How Big Data Succeeds
Big Data analytics seems stuck. Spending grows, but returns on the spending are elusive. Gartner is among the most consistent chronicler of the challenge:
Big Data projects get stuck at the pilot stage; http://www.gartner.com/newsroom/id/3466117
Most projects will fail this year; http://www.gartner.com/newsroom/id/3130017
Of course, this prompts a great deal of writing. Topics range from “how to not fail” to, “how to take Big Data baby steps,” to “buy this stuff and your Big Data will magically succeed.”
The first thing that seems worth pointing out is the definition of “success” can vary.
The application of Artificial Intelligence to Big Data is a great example of defining success. As we’ve pointed out before, there are dozens of firms offering recommendation engines to help your customers shop on line. But they don’t work very well, and customers don’t like them. But Walmart and Amazon must use them. If they randomly recommend the millions of things they offer, they have a near zero chance of making a useful suggestion. So, being wrong even 90% of the time is a huge improvement.
You can read more about that, here – https://lone-star.com/artificial-intelligence-experiments-episode-4-using-ai-or-digital-twins/
And of course, AI using online unstructured data is prone to seduction by trolls, and errors; so, we can’t expect it to be really right all the time. Microsoft’s ill-fated Tay turned from being a chatty simulation of an adolescent, but quickly turned nasty when interacting with real humanity on Twitter. This idea is explored more fully here – https://lone-star.com/artificial-intelligence-experiments-episode-3-evil-ai/
But that may be alright if our goal is to be less wrong. Being less wrong is one way Big Data can succeed.
However, if we want to be mostly right, we need a more reliable cause-effect structure to our algorithm using our data feed.
That means we need some form of reliable provenance and ways to test the data stream for pollution. https://lone-star.com/where-did-this-come-from/ This may still employ some form of machine learning (call it AI if you like). But the established cause-effect relationships which G.E.P. Box called “mechanistic” must be preserved as foundational truth so our algorithm can’t become untethered like Tay did.
We think in many cases this means computing at the edge, in particular for IoT. And we mean real analytics at the edge, not just data packing. It is much harder to lose track of the data and its truth when we compute at the point of the data sources, and at the point of need. This is why Lone Star offers AnalyticsOSSM.
For longer term, big data, we think this usually mean a probabilistic digital twin.
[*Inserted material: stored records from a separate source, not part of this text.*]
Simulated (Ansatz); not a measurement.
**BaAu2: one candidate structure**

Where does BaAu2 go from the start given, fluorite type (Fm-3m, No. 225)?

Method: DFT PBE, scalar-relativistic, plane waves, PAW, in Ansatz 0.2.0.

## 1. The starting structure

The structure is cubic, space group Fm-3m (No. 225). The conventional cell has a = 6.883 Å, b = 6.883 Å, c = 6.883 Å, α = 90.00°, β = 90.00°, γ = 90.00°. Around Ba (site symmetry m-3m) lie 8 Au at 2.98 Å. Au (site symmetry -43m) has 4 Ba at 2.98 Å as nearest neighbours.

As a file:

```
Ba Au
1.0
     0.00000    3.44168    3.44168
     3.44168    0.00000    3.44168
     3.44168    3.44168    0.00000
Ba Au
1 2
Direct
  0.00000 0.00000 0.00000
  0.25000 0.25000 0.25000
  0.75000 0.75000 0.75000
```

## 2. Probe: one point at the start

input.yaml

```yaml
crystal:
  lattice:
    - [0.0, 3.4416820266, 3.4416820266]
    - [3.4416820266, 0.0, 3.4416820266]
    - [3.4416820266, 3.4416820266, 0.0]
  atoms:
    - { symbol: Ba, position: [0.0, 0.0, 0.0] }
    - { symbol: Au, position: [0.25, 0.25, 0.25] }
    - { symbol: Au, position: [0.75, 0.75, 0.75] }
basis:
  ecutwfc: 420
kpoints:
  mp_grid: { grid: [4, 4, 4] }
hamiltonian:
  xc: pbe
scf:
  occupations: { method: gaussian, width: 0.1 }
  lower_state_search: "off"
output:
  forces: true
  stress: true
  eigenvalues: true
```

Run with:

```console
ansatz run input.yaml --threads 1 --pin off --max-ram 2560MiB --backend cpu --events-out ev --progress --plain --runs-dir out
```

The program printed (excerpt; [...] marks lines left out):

Two projects we are working now will ingest the results from millions of transactions (in one case) and billions (in another), But this will be done in a highly-compressed form. Even that compressed form will be further reduced to a description of uncertainty (a probability distribution). We are delivering these with TruNavigator®.
Both TruNav™ and AnalyticsOSSM are designed for Boxian modeling – Cause and effect in the face of uncertainty. They are powerful ways Big Data can succeed.